Maybe you've caught it, or maybe you're unfamiliar with the overly dramatic, unrepentant world of wrestling, but Boehner's arrogant center-ring posturing is powerfully reminiscent of a brash, leotard-wearing body slammer. It occurred to me, as well, that we should embrace this notion of politics-as-wrestling and introduce some common elements.
Speech Busting –
When Boehner stepped to the microphone, loudly and contemptuously pronouncing his intention to (once again) fight tooth-and-nail the President's agenda, he knew that the only recourse his opponents had were to wait for their moment in the camera light to respond in-kind, avoiding any public face-to-face interaction that might lead to a more productive discussion.
What if, instead of manipulating the public discourse by casually reading his sound byte to be repeated over and over on the evening news, suddenly the lights dim and "Hail to the Chief" begins to play. President Obama marches in with his entourage and as the crowd cheers (or jeers,) he steps up to his own podium (this will have to be placed there during his entrance… the logistics are still messy) and casually remarks to Boehner, "And why is that, Speaker?"
Would this inevitably lead to an immediate deflation of pomposity? There is no guarantee. Yet, it does seem relieving to think that more politicians would be less inclined to spout a loaded statement bereft of respect or substance if they had the constant and nagging concern that their words may not be left to linger long enough for them to enjoy the safety of a "no further comment."
Ring-side seating –
I'm quite sure that the only record we have of the budget negotiations are the simple sound bytes I mentioned in the preceding paragraphs. Rife with bullshit about whose fault it is and who has the American People's (see Stop Calling Me the American People by Chase McGee) best interests at heart. No minutes were made available, no C-SPAN-esque midnight showing – just the perennial political posturing that follows every piece of backroom legislation where everyone can claim a bit of the "victory" and also chastise the stalwart maneuvers of the opposing party.

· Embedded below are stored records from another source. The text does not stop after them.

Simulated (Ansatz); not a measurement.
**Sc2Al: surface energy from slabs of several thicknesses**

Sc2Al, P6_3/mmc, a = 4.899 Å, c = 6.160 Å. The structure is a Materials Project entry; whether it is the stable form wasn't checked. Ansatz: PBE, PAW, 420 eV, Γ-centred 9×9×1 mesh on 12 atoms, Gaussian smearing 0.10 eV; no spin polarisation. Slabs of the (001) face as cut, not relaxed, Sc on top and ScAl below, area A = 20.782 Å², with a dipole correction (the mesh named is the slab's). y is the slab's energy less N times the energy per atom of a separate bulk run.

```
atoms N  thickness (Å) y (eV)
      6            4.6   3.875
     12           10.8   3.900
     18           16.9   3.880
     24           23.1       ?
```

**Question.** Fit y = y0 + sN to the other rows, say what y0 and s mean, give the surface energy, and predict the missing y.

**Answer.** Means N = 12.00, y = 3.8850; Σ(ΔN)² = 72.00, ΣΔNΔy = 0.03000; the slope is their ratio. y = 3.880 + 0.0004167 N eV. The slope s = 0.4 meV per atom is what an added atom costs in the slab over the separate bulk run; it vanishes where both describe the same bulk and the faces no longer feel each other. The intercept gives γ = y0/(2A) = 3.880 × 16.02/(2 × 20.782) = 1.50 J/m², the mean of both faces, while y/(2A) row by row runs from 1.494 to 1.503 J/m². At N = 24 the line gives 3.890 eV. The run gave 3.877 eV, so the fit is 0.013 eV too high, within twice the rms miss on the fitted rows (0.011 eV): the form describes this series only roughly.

How about instead of this closed-door discussion that arbitrarily decides the general direction of America (and implicitly, the best interest of the "American People,") all discussions of such a profound magnitude (budget, foreign policy, ie. Libya) be held in a forum where perpetual surveillance is fundamental to the discussion. We're not talking the halls of Congress; by furtively darting into the seclusion of the White House chambers when the floors of Congress would have sufficed, our representatives have lost their privileges to have a venue of their choosing. We need stadium seating (Hell, we can charge admission) in a massive Madison Garden-like arena where every word, calculation, and opinion is subject to scrutiny. The responses would be, indeed, measured and political, but at least the wary eyes of democracy will have a diminishing effect on the otherwise cavalier suggestions that assuredly take place in the comfort of a windowless room. As an added bonus, any post-posturing would be unnecessary and hopefully met with a "What the Hell, man? We were there."
Tag Teams -
Party polarization in this day and age is sickening. I understand that there will always be an ideological divide in politics, but when such a disparity reaches a point marked by derision as opposed to compromise, hyperbole in place of reason, and anger in place of composure, we have arrived in stasis – we cannot move on our own objectives if we spend our entire wealth of energy fighting the opposition's.
Instead of taking on "The Great Recession" and Debt "Armageddon" Ceiling on by ourselves, there needs to be an outstretched hand by the side of the ring looking to contribute to the fight in a meaningful way. Looking at today's grudge match, it looks like one party is being bludgeoned while his tag team partner looks on and asserts he's doing it wrong.
Most of the nation understands that there is not going to be a clear and painless solution, but much of the comfort being sacrificed is clearly an effort by the GOP to kill two birds with one stone. This is not compromise, this is blackmail. With outright mistruths about Planned Parenthood and lousy shots at the EPA, the Republican Party is standing on top of the pile of rubble we call the economy, announcing a promise of a solution "just so long as the Democrats will be willing to bend a little."
To suggest that only one party proffers self-serving misdirection would be a disservice to reality, but in the scope of the "best interests of the American People," wouldn't it be nice for BOTH of them to cut the crap?
True Democrats want to tax the rich, keep the social safety nets, and pull back our foreign engagement. Republicans want to reduce taxes to the upper echelons, greatly reduce our current budget for social safety nets, and keep a strong presence in "The War on Terror." Now that we've cut through any obfuscating bullshit:
LLLLEEEEETTT'S GET REAAAAAAAAAADY TO RUUUUUUUUUUUUUUUUUMMMMMBBBBBBBLLLLLLLLLLEEEE!